Friday, November 25, 2011

Nick Clegg offers hope with £1bn Youth Contract

It was good to wake up this morning to see Nick Clegg on tv talking about the Coalition Government's new Youth Contract, which aims to reduce youth unemployment which, at over a million, is at an unacceptable level.

Nick has always got how important it is to make sure young people were properly supported. In 2009, he launched his "Lifeboat for a lost generation" when Labour were failing to do anything sensible about youth unemployment.

It was really disheartening to see Ed Miliband and David Cameron bandying statistics around at Prime Minister's Questions the other day. Neither of them gave any impression of actually caring about the young people affected. I'm sure that's not necessarily true, but they simply didn't show it.

Every single young person should have access to either a job or some form of training - they should not be just left, unsupported.

To that end, Nick has been promoting the new Youth Contract which aims to:

  • give 160,000 wage subsidies and 250,000 work experience placements
  • at least 20,000 incentive payments to encourage new apprenticeships in England
  • more support in job centres and specialised help on applying for jobs
  • reaching out to most disengaged 16 and 17 year olds to find the best option for them whether it be back to school, apprenticeships or work placements
It seems to be a good range of measures which will help people in the way that best suits them, rather than a one size fits all programme.  It remains to be seen if the wage subsidies will work or whether employers will just get rid of people after 6 months and take someone else on - there needs to be proper safeguards to make sure that doesn't happen. However, Nick explained on BBC Breakfast this morning that employers had said that it was the initial costs of employing someone they needed help with. I want to be sure that any employer exploiting the system will not be given a single penny more of public money.

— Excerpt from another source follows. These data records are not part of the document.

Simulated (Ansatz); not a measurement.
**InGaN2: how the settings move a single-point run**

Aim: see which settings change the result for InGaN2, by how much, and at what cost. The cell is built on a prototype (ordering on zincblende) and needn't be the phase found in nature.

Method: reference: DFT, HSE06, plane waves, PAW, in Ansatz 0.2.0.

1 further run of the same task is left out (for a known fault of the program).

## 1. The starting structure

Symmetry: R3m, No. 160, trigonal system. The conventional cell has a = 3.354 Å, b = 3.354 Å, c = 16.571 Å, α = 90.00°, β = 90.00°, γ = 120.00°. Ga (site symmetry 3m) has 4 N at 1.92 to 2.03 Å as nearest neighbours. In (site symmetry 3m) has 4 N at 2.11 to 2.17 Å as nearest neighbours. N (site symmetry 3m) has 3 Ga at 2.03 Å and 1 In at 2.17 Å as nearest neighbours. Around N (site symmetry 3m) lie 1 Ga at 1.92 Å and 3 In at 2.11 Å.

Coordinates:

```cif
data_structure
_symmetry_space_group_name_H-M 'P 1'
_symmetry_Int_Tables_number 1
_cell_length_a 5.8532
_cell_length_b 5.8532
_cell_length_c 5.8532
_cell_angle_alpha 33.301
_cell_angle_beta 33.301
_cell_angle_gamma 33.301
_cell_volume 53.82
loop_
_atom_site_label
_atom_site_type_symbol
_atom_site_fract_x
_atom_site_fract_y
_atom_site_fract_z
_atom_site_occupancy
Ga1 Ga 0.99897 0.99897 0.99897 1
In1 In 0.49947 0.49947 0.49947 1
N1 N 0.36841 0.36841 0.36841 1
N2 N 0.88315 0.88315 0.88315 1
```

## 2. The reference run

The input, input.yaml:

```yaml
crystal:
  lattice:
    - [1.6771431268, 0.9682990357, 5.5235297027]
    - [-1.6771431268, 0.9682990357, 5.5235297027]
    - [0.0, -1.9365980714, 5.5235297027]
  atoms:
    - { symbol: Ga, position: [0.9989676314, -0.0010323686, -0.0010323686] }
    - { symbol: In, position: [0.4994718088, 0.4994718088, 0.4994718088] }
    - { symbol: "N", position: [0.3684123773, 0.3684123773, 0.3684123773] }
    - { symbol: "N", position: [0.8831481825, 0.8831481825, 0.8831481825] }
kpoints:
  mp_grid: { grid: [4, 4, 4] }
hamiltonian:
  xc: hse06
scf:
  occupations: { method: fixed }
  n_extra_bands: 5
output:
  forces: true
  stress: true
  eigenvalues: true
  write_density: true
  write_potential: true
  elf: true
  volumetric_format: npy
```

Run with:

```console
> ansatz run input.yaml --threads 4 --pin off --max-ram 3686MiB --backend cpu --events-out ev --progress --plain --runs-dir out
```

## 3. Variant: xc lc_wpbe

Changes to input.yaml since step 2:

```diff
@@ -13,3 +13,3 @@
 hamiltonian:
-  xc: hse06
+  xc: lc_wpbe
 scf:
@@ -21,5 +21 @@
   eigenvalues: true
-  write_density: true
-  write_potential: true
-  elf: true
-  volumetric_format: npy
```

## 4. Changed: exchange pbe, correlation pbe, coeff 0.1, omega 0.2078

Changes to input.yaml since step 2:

Let's hope that this set of measures will work and that young people will find it easier to get jobs or training that suits them.

Nick said:
The aim of the Youth Contract is to get every unemployed young person earning or learning again before long term damage is done. “This is a £1bn package and what’s different about it is gets young people into proper, lasting jobs in the private sector. “But it’s a contract, a two-way street: if you sign up for the job, they’ll be no signing on for the dole. You have to stick with it. “Youth unemployment is an economic waste and a slow-burn social disaster. “We can’t lose the skills and talent of our young people – right when we need them most. We can’t afford to leave our young men and women on the scrap heap. We need the next generation to help us build a new economy.  “If people are out of work when they’re young they bear the scars for decades. If they have a false start, they might not ever fully catch up. “These are tomorrow’s mothers, fathers and tax-payers. If they end up falling behind our whole society pays the price.      “It hasn’t been easy to find £1bn but it is the right thing to do. “We won’t allow the children brought up in the boom to bear the brunt of the bust. The next generation must not pay the price for my generation’s mistakes. So the Coalition Government won’t sit on our hands and let a generation fall behind.  “We want to give every young person a reason to get up, a reason to go out, and a reason to feel great at the end of the day. “Despite the huge pressures on the public purse we’re pulling out all the stops.


2 comments:

Anonymous said...

As a person who has worked for about 15 years in the "back to work" business, and in particular recently with 15 and 16 year olds looking for a start in life after school, I'm always interested in any new scheme the government, whether ours or the one in London comes forward with.

My main worries about this pretty expensive package is that employers will (as Nick said) be tempted to exploit the situation.

It is, with respect, all very well to have the deputy prime minister say that he will act if he finds any case where this is happening, but in honesty, every scheme I have seen has employers who use it.

The trouble is that no one reports it. At every level people are just happy to have another placement. Whether it is the agency that the government pays by results, the Jobcentre, the DWP, or indeed the cabinet minister responsible, IDS or NC.

Everyone wants the placements, everyone wants the numbers in their area to be reduced. At the top, a million young unemployed is a national disgrace, and clearly an embarrassment to the Tories in particular, who did the same thing last time we had the misfortune to have to live under their beneficence.

My second worry is that staff, on targets, will be pressing kids to do things that they simply aren't interested in. I've watched people do it and I've had lads come and tell me that the staff are trying to get them, for example, to join up, and they don't want to but they are scared of what the JC will do if they turn it down.

These are people's lives, not figures, statistics. Margaret Thatcher hid the unemployed on sickness figures. The Tories have form!

But under Labour it was the same. Targets, targets, targets... and to hell with the kids.

I hope that, a t the most vulnerable time of their lives, these children (because that's really what they still are) are treated with care and compassion, not dumped into places they hate to satisfy some target driven functionary.

I generally welcome the moves, but after years of experience I am very suspicious of them

Lee said...

Tris; I'm a member of the lost generation of the early 1980s - approaching fifty and still looking for my first job. I agree with everything you've written, but practical solutions are required...my suggestion is to make the local authority the employer-of-last-resort for people once they've been unemployed for a set period of time.